The Internet Archive has by far the
largest archive of Web content but its preservation leaves much to be desired. The collection is mirrored between San Francisco and Richmond in the Bay Area, both uncomfortably close to the same major fault systems. There are partial copies in the Netherlands and Egypt, but they are not synchronized with the primary systems.

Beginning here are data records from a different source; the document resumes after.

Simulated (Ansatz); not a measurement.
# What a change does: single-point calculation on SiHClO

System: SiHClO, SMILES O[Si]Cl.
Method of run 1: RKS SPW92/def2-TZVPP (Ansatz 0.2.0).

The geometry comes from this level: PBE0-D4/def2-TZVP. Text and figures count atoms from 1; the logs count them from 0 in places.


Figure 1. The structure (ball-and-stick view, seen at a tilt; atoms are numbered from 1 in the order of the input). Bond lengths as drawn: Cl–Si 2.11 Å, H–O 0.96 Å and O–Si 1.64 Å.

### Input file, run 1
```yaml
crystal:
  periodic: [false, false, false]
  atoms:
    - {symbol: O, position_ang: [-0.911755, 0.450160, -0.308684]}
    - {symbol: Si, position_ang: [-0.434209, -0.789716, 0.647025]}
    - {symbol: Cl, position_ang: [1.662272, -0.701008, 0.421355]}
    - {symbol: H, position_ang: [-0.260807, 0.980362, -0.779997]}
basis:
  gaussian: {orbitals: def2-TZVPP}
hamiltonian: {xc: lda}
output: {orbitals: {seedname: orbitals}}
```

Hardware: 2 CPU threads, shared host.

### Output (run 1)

Now, Andrea Goethals and her co-authors from the
IIPC Preservation Working Group have a paper entitled
Facing the Challenge of Web Archives Preservation Collaboratively that reports on a survey of Web archives' preservation activities in the following areas; Policy, Access, Preservation Strategy, Ingest, File Formats and Integrity. They conclude:
This survey also shows that long term preservation planning and
strategies are still lacking to ensure the long term preservation of web
archives. Several reasons may explain this situation: on one hand, web
archiving is a relatively recent field for libraries and other heritage
institutions, compared for example with digitization; on the other hand,
web archives preservation presents specific challenges that are hard to
meet.
I discussed the problem of creating and maintaining a remote backup of the Internet Archive's collection in
The Opposite of LOCKSS. The Internet Archive isn't alone in having less than ideal preservation of its collection. It's clear the major challenges are the storage and bandwidth requirements for Web archiving, and their rapid growth. Given the limited resources available, and the
inadequate reliability of current storage technology, prioritizing collecting more content over preserving the content already collected is appropriate.